Pakistani Prime Minister Imran Khan said in a surprise announcement that he would grand citizenship to Pakistan-born children of Afghan and Bengali refugees, many of whom have lived in the country for several decades. “Afghans whose children have been raised and born in Pakistan will be granted citizenship inshallah [God willing] because this is the established practice in countries around the world,” Khan said as quoted from Pakistani media. “They are humans. How come we have deprived them and have not arranged for offering them national identification card and passport for 30 years, 40 years?” He said that the identity crisis of thousands of Bengali and Afghan immigrants is pushing them to crime and thus the children’s lack of documentation and education has also prevented them from getting jobs and social rights.

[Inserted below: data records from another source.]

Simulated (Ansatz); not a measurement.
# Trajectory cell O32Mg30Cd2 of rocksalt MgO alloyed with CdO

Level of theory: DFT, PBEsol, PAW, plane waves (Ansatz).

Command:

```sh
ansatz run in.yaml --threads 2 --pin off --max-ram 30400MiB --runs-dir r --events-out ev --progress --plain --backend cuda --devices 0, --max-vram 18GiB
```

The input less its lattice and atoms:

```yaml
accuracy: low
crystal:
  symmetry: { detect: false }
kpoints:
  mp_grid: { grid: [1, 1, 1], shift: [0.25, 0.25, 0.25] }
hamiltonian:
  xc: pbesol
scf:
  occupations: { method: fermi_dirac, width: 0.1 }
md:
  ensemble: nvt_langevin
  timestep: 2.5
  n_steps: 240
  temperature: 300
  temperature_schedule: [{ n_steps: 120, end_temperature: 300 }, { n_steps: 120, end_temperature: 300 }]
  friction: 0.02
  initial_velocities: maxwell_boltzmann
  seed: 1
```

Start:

Mr Khan made the announcement during a visit to city of Karachi, which has a large Afghan population and has also been plagued by gang violence. “Terrorism and target killing has declined in Karachi but there is a major reason behind the street crimes. It is an underclass. They are illiterate and jobless. They are the Bengalis and Afghans who are living in Pakistan, he said, adding that “These immigrants have lived here for decades, their children were born here, but they don’t have identity cards and passports,” he said. The people of this deprived class can’t get jobs without ID cards and passports, so our government has decided to issue them computerized national identity cards and passports, Khan said according to Pakistani media.
The United Nations has welcomed Imran Khan’s announcement. According to the United Nations refugee agency, Pakistan has had one the largest refugee population in the world, including roughly 2.7 million who went from Afghanistan. About 1.5 million would be affected by the announcement. They include the displaced families have who fled decades of conflict, ethnic and religious persecution, poverty and economic hardships in the country. There are also some 250,000 Bengalis, many of whom arrived during Pakistan’s civil war in 1971, when East Pakistan broke away to declare independence and become Bangladesh. 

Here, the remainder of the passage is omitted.